Modern applications run typically in the cloud. As good residents, distributed applications must fulfill many requirements in order to enable reliable operations and maintenance. This article summarizes the most important points in order to go live and to keep applications healthy over their lifetime.
All modern cloud applications should comply with the 12-factor app principles:
- Codebase is tracked in a version control system, the same code will be deployed in different environments
- Dependencies are shipped with the deployable artifact
- Backing Services can be detached and re-attached without code changes (e.g. database, message broker)
- Config remains in environment variables
- Separate stages for Build, Release, Run
- An application runs as a single stateless process. Data must be stored in a database.
- Port Binding: applications export their service via a port binding
- Concurrency, services are horizontally scalable
- Disposability, applications are disposable, startup fast and support graceful shutdown (handles OS signals)
- Dev/Prod parity, environments are as similar as possible
- Logs are treated as a continuous stream of events (no log-file rotation)
- Admin processes, e.g. database migrations are done as one-off admin process within the same environment as the long-running application
More often than not, developers are busy with adding new features but for reliable and robust applications, they must focus on cross-functional features too. With a DevOps culture, developers should collaborate closely with the ops-team and should know the infrastructure as well.
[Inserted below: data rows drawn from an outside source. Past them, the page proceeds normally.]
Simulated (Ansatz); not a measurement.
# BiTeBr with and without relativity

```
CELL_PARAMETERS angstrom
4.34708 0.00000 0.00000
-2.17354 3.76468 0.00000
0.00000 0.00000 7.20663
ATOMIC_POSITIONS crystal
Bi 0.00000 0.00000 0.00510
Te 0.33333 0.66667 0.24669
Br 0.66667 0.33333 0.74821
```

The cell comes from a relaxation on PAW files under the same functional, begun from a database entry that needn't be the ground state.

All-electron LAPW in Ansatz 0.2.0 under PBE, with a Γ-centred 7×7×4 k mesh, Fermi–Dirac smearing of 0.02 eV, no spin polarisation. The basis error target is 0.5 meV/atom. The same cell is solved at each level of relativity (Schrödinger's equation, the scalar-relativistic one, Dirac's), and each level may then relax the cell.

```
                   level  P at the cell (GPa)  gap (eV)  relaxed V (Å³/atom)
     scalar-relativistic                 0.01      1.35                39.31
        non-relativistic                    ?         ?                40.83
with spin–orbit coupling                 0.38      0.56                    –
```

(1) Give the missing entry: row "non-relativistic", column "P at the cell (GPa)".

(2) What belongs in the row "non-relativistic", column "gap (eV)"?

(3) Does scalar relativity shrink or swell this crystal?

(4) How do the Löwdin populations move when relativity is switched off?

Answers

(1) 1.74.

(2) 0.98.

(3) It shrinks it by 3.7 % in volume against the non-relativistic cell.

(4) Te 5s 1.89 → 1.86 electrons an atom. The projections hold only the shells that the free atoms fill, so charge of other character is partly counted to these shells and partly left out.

build with one command, complex logic should be abstracted away inside a script
integrate unit tests into the CI build
add integration tests, load tests, only add minimalistic end-2-end tests because they are costly to maintain
don’t forget the fallacies of distributed systems, add retries with backoffs for idempotent requests, circuit breakers, load-shedding
know the application’s resource limits - set them accordingly!
add health and readiness checks to the applications
use feature flags instead of spinning up whole environments (enable/disable features for a selected userbase)
consider multi-tenancy from the start (regions, users)
- use a modern CI/CD pipeline with a simple branching strategy like github flow, avoid gitflow
- keep the CI pipeline simple, move complex logic into scripts
- backup strategy for databases
- regular firedrills (restore backup)
- keep the number of environments low (preferably Dev and Prod)
- for an healthy DevOps culture, developers should do operations too. They should feel the pain during an outage. Afterwards they will write more robust code 😄
- the whole infrastructure is available as code IaC (terraform, AWS CDK, Azure Bicep)
- infrastructure is treated as normal code with the same process (kept in version control, pull requests, CI/CD pipelines)
- optionally, use GitOps tools (flux, ArgoCD)
Keeping a comprehensible overview over distributed systems is much more complex than with monolithic architectures. Therefore good observability is critical.
- log to STDOUT/STDERR
- structured logging with JSON
- add request-ids to log-events
- logs are ephemeral - don’t use logs as persistent data store!
- track at least the four golden signals
- RED pattern (Request Rate, Error Rate, Duration)
- USE pattern (Utilization, Saturation, Errors)
- define SLIs, SLOs, SLAs and monitor them
- alert on reasonable signals (don’t over-alert - otherwise people will start to ignore the alerts)
- up-time availability checks
- dashboards for the most relevant metrics
Technical documentation is the gateway for a better understanding and helps to build a mental model of the complex, intertwined parts of big distributed systems. Good documentation is crucial for new team members and for your future self.
- architecture diagrams visualize the IT landscape and give an overview of all participating applications and their relations
README.mdin root directory
- project overview and purpose
- development instructions (build commands, how to setup the project locally)
- references to other helpful documentation and related git-repositories
- playbook/runbook with helpful instructions (how to handle incidents, useful logging/metrics queries, dashboard links)
- architecture decisions records ADRs
The cloud is expensive. Hence it is important to have cost transparency in order to provide exact billings per organizational grouping. Further current costs should be monitored and alarms should be triggered if they are too high.
- tag infrastructure (project, department, team, contact persons, cost center)
- quick dashboard for monthly costs